Major League Baseball officials announced on Wednesday the elevation of the United States Negro Leagues to “Major League” status, adding the statistical records from more than 3,400 players to its archive.
MLB officials said the move was a “product of evaluation through this year,” which led the league, through a series of conversations with the authors of the Seamheads Negro Leagues Database, to decide that inclusion of records and statistics from the Negro Leagues was “long overdue.” The records added are from players who played in the Negro Leagues from 1920-48.
“It is MLB’s view that the Committee’s 1969 omission of the Negro Leagues from consideration was clearly an error that demands today’s designation,” MLB wrote in a statement.
A twitter post from MLB said the Negro Leagues “produced many of our game’s best players, innovations and triumphs against a backdrop of injustice.”
MLB is correcting a longtime oversight in the game’s history by officially elevating the Negro Leagues to “Major League” status. pic.twitter.com/gPSaTbD5Ud
— MLB (@MLB) December 16, 2020
The move comes amid a year punctuated by social justice protests leveled by athletes across all major U.S. sports leagues, calling for greater understanding of racial issues experienced by players, past and present.
“We are now grateful to count the players of the Negro Leagues where they belong: as Major Leaguers within the official historical record,” MLB Commissioner Robert Manfred wrote.
Some of the greatest Negro Leagues ballplayers of all time, including center fielder Willie Mays, pitcher Satchel Paige, catcher Josh Gibson, and left fielder Monte Irvin will have their statistics boosted following the decision.
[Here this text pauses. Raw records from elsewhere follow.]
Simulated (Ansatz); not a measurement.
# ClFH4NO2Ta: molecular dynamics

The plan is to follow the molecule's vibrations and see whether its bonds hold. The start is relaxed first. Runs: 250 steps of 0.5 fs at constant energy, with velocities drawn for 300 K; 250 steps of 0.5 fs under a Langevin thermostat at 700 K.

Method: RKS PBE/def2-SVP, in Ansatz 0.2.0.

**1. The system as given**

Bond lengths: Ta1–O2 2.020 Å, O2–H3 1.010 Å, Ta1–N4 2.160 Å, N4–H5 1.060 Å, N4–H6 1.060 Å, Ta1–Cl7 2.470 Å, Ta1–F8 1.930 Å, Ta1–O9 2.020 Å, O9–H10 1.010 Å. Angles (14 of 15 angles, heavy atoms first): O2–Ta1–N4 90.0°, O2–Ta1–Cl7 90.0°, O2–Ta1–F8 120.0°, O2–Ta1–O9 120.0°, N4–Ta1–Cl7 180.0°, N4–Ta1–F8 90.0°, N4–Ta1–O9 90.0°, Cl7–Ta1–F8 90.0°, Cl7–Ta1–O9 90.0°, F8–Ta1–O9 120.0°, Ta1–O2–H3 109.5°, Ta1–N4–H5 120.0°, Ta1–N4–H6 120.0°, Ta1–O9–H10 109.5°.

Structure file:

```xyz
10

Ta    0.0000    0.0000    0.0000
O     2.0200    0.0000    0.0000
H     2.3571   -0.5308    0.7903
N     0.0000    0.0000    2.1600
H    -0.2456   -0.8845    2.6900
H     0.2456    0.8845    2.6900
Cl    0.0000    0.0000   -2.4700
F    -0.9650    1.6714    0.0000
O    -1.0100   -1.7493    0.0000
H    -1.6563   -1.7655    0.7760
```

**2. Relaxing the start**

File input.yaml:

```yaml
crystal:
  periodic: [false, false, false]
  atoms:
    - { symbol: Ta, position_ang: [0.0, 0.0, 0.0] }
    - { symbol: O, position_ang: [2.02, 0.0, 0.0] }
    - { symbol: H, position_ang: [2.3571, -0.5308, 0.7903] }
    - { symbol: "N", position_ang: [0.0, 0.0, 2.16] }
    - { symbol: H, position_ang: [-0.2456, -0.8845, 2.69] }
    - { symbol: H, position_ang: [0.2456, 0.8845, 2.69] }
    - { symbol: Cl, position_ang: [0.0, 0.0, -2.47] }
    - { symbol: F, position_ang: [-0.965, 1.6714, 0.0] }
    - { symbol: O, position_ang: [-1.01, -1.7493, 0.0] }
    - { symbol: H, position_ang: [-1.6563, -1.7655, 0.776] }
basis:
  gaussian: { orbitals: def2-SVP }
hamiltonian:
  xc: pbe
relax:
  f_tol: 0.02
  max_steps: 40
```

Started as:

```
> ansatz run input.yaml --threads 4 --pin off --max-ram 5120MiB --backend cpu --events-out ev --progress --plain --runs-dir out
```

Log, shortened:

Gibson’s .441 batting average in 1943 will now stand as the greatest batting season in history, and Paige will be marked as recording more than 150 wins, an addition of at least 146 wins that were not lodged in MLB’s record books.
According to the MLB, the leagues that will be added to its database include the Negro National League (I) (1920–1931), the Eastern Colored League (1923–1928), the American Negro League (1929), the East-West League (1932), the Negro Southern League (1932), the Negro National League (II) (1933–1948), and the Negro American League (1937–1948).